Why did Pierrot give her a list of bistros?
Alphonse counters that they are in a city with 37 movie theaters. He intends to go to the movies. And eat if there is time left over.
She refuses. He agrees to do what she wants on one condition.
That you marry me.
He proposes!
Outside Jean-Francois has Odile the make-up girl try on an outfit so that she can be in the scene.
Ferrand the director talks to us in voice-over as he walks across the lot. Shooting a film is like crossing the Wild West in a stagecoach. You start out hoping for a nice voyage but soon you wonder if you will ever reach your destination.
He has lots of decisions to make. Sometimes he knows the answer and sometimes he does not.
Lajoie the Production Manager shows him two cars--a red one and a white one. He picks a third, a blue one. Which belongs to his AD. Maybe he will not mind.
Bertrand the Producer says the Americans insist the film be finished in seven weeks. Ferrand will talk to Jean-Francois about it. Jean-Francois is the 1st AD.
Odile shows him Severine's wig. Is it too light? Ferrand does not know.
Bernard the Property Master shows him a group of guns. Ferrand picks one for the final scene.
It is time to watch Dailies. Or Rushes.
All crew report to the screening room.
Severine is absent. She never comes to rushes. Alexandre is at the airport. There may be something wrong in his private life. Or he may be picking up someone.
Ferrand talks to Yann. The editor. Played by Yann Dedet. The editor of this film.
We watch the Rushes.
We watch the reactions.
Liliane shares a cigarette with Pierrot the Photographer. Alphonse sees it and grows jealous. He reaches over to touch her. She accepts.
Lajoie the Production Manager rushes in to tell Bertrand the Producer some news. Bertrand tells the crew.
There has been a power failure at the lab. The footage of the crowd scene has been lost and will have to be reshot.
It is time for the first scene between Alexandre and Severine.
The crew sets up an interior shot on the sound stage.
Alphonse tells Ferrand that he and Liliane will be getting married. Ferrand congratulates him. Alphonse asks Ferrand to be his best man. Ferrand is flattered. He agrees.
Later on set Ferrand congratulates Liliane. After he leaves she looks as though she does not know what he is talking about!

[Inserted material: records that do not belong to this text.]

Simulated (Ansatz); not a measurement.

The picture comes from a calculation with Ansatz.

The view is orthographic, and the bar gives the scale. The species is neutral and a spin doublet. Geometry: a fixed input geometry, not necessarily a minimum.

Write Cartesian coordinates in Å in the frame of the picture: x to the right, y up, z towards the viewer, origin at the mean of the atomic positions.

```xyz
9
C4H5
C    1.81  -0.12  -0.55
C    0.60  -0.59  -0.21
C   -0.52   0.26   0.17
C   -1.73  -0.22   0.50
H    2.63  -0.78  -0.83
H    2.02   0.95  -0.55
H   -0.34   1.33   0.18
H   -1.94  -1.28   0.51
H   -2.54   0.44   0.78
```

A man introduces Ferrand to two women. He is pitching them to him. How did he get here?
Jean-Francois the 1st AD approaches and tells Ferrand he needs him for something urgent. He walks him away. Ferrand asks what is urgent. Jean-Francois says, Nothing. I was rescuing you.
Jean-Francois is played by Jean-Francois Stevenin. Who is the 2nd AD of this film. Or in France, the Assistant Assistant Director. Jean-Francois is short and somewhat stocky with balding hair and a low center of gravity. He looks like a cross between Jason Alexander and Walton Goggins. He is wearing a green varsity-style jacket over a mustard plaid collared shirt.
Another stranger is sitting on set. Talking to the Producer.
Ferrand asks who he is. Jean-Francois says he is the police officer who gave them permission to film in the street. So Bertrand invited him to watch. Ferrand asks, Do I watch him work? When he arrests people? Jean-Francois laughs. Ferrand has to work in front of onlookers. He does not like it. It is part of the job.
They set up the shot.
They roll.
They slate.
They call Action.
Severine begins but says the wrong name. Another take. Severine begins but forgets her line. Another take. Severine asks Ferrand if she can do it as she does it with Federico, with numbers.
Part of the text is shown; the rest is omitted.